Abstract
We report heating rate measurements in a microfabricated gold-on-sapphire surface electrode ion trap with a trapping height of approximately 240 μm. Using the Doppler recooling method, we characterize the trap heating rates over an extended region of the trap. The noise spectral density of the trap falls in the range of noise spectra reported in ion traps at room temperature. We find that during the first months of operation, the heating rates increase by approximately one order of magnitude. The increase in heating rates is largest in the ion-loading region of the trap, providing a strong hint that surface contamination plays a major role for excessive heating rates. We discuss data found in the literature and the possible relation of anomalous heating to sources of noise and dissipation in other systems, namely impurity atoms adsorbed onto metal surfaces and amorphous dielectrics.

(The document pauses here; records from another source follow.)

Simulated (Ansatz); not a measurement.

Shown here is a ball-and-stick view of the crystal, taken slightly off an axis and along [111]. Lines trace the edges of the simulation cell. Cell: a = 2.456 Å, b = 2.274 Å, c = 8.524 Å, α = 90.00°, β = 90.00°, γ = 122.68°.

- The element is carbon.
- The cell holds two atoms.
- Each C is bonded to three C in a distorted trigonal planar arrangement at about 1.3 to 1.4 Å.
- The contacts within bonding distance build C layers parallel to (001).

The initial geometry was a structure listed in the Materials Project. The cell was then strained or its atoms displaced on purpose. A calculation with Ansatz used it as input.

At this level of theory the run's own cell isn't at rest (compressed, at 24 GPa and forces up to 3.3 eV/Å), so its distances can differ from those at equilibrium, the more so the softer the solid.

GENERAL SCIENTIFIC SUMMARY Introduction and background. An environment free from electric field noise is important in many fields of science. For example, work in the fields of nanomechanics, nanoelectronics, superconducting quantum electronics, ion trap quantum computing and measurement of weak forces is impeded by excessive electric field noise originating from nearby surfaces. Single trapped ions are extremely sensitive sensors for this type of noise, and experiments with ions trapped near metallic surfaces reveal noise several orders of magnitude stronger than simple estimates based on Johnson noise suggest.
Main results. To date, not much is known about the origin of this noise. We use a single trapped ion to map the electric field noise above a metal surface and find that the noise depends on position and increases with time. We conjecture that the noise stems from a locally contaminated metal surface. We also present a model for the electric field noise measured in ion traps. In our model the noise originates from fluctuating electrical dipoles that can form on metal surfaces even in ultrahigh vacuum conditions. Similar mechanisms are believed to contribute to noise in superconducting electronics and dissipation in non-contact friction measurements with metallized atomic force microscopy tips, suggesting a possible common cause across the various fields encountering electric field noise.
Wider implications. This result also suggests that surface cleaning methods, widely used in the surface science community, could provide a drastic reduction in electric field noise in ion traps, a long-standing goal in the ion trap community.
Figure. Spectral density of electric field noise measured using a single ion above a gold surface, as a function of position along a line. A maximum is seen around a region of possibly high surface contamination.